In 2008, as the housing market was collapsing, Meritage Homes faced two major issues.
One, like a lot of other builders at the time, it was having trouble moving homes. While the Scottsdale, Ariz.–based public builder had a good feel for its new-home competition, resales were another story.
"We had a lot of communities that we were really struggling to sell houses with," says Meritage CEO Steve Hilton. The new-home builders' prices "were the same as ours, and we were still not selling as many houses. We found out quickly that it's not about other new home comps. It's about where our price is relative to the resale market. We found out we didn't have good information on resale prices."
The other problem wasn't quite as dire as a lack of sales. At a time when most builders were jettisoning land and cutting overhead just to stay afloat, Meritage wanted dirt—not a bad position to be in. But it needed a targeted approach as it amassed land positions. "When we started buying land again coming out of the downturn, we needed to really make sure we bought land at the right places for the right price," Hilton says.
Though Meritage's dirt and sales dilemmas had vastly different origins, Hilton found the solution for both in one place—data. The company lured Centex veteran Phillippe Lord from Acacia Capital, which sold lots to builders, to the lead a new venture—using numbers to better target and guide land buying, product decisions, and pricing information.
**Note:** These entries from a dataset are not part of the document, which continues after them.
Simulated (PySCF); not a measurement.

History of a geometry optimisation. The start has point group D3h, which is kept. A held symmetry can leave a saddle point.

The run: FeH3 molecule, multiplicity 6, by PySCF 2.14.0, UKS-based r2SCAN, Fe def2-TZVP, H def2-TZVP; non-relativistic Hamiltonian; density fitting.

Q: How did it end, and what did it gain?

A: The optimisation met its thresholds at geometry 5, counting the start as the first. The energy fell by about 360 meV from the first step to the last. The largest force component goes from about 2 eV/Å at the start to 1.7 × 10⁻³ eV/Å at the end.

"We're happy we did it, and I don't think we could live today without it," Hilton says about the data program. "It's where the world is heading in home building, just like it is in sports and many professions. Housing analytics, we believe, are essential to making the right decisions."
As the data program has grown, so has Meritage. The No. 9 builder on our latest BUILDER 100 list, it closed 5,862 homes in 2014—11.43% more homes than 2013—and saw a 19.45% increase in gross revenue.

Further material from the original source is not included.